I suppose if used together, delivered by a priest suitably skilled at oratory, listing a whole series of examples of devout Christians defeating dragons might have some rhetorical, persuasive power behind it. "Did not St Butface not smite the dragon with his mighty club ? And did not St Windolene not crush the heathens as St Gertrude did vanquish the firebeast of Moronia ?". That sort of thing. As it is, without context there's not much to say about them. Typically the dragon is very easily vanquished, literally in some cases just by the sheer power of belief or making the sign of the cross, nothing more than that.
On its own each of these sort of stories are deadly dull. There's nothing at stake, no risk to the protagonists, the defeat of the dragon is assured. The dragon usually seems to symbolise paganism or some such, but is barely developed beyond merely naming it as a dragon. Everything about these stories is zero dimensional and presumably aimed at very simple, very stupid people.
There is one interesting exception that nevertheless fits the general description though. The twelfth century Abbot Herman of Tournai describes how God, rather than the Devil, sends a dragon which lays waste to an entire town for the relatively minor crime of refusing to welcome visitors carrying holy relics. Herman's gracious host himself escapes by the usual virtue of just being sufficiently pious, and the offending deacon has to seek God's forgiveness. These are all the usual tropes of the genre, but still, for God to send a five-headed dragon to burn a town to ashes for such a minor misdemeanour is surprising. Tolkien held that the earlier writer of Beowulf was no muddled Christian-Pagan hybrid, but this story only bolsters my disagreement* : even in these later ages, the distinction between the two is not at all sharp. Christianity itself, with its prophets, saints, messiah and holy trinity, has never really managed (in some ways) to fully escape the pagan past.
* And also Tolkien's claim that "a dragon is no idle fancy", with so many of the stories presented here being quite literally nothing more than that. It should be no idle fancy, but it often was.
2) Traveller's Tales
By number if not by total length, these probably make up the bulk of the collection. Anecdotal incidents abound of unwary travellers who had an unlucky encounter with a dragon, in which still nothing much is at stake except (at least) the traveller themselves. These aren't usually adventurers or explorers, just ordinary people who were in the wrong place at the wrong time. The point of these, if there is one at all, seems to be only to tell people to take care on the roads, much as we'd take note of a traffic report. At most they're concerned with establishing the existence of the beasts and their general characteristics, but nothing more than that. Everything is presented in a very matter-of-fact way.
This often makes the dragon itself narratively uninteresting. It doesn't carry any greater significance, it's just an animal which exists and does its thing, with no supernatural attributes of any kind except perhaps size. Even in the story of St George, the poor dragon itself only gets a walk-on part, though at least the rest of the story has some surprising redeeming qualities (see "literature" in the next post).
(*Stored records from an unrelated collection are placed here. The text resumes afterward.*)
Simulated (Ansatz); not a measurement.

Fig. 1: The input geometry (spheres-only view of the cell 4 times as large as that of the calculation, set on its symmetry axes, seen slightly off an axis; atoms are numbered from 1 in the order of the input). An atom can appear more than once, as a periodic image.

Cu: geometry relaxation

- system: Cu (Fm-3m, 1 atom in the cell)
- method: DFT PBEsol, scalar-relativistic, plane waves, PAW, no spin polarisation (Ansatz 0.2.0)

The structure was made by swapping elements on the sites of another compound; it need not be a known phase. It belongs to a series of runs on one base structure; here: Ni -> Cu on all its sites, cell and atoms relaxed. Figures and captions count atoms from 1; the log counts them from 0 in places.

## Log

The Roman story of the dragon of Bagrada river in Tunisa exemplifies this sort of "traveller's tales" variety of dragon. It reads an awful lot like fan fiction : not actually at all bad in its description, but only hopelessly boring in narrative. The dragon is at least, unlike in the Christian warning stories, described in truly fearful terms, but in the end it's just an animal. The characters are still pretty lifeless : the main protagonist is brave but his companions are not, and in the end he goes forth and kills the beast without too much fuss and bother. More interesting is how often this particular story was repeated by later chroniclers, being held up as a standard piece of evidence that of course dragons existed – even though it reads very obviously as pure fiction.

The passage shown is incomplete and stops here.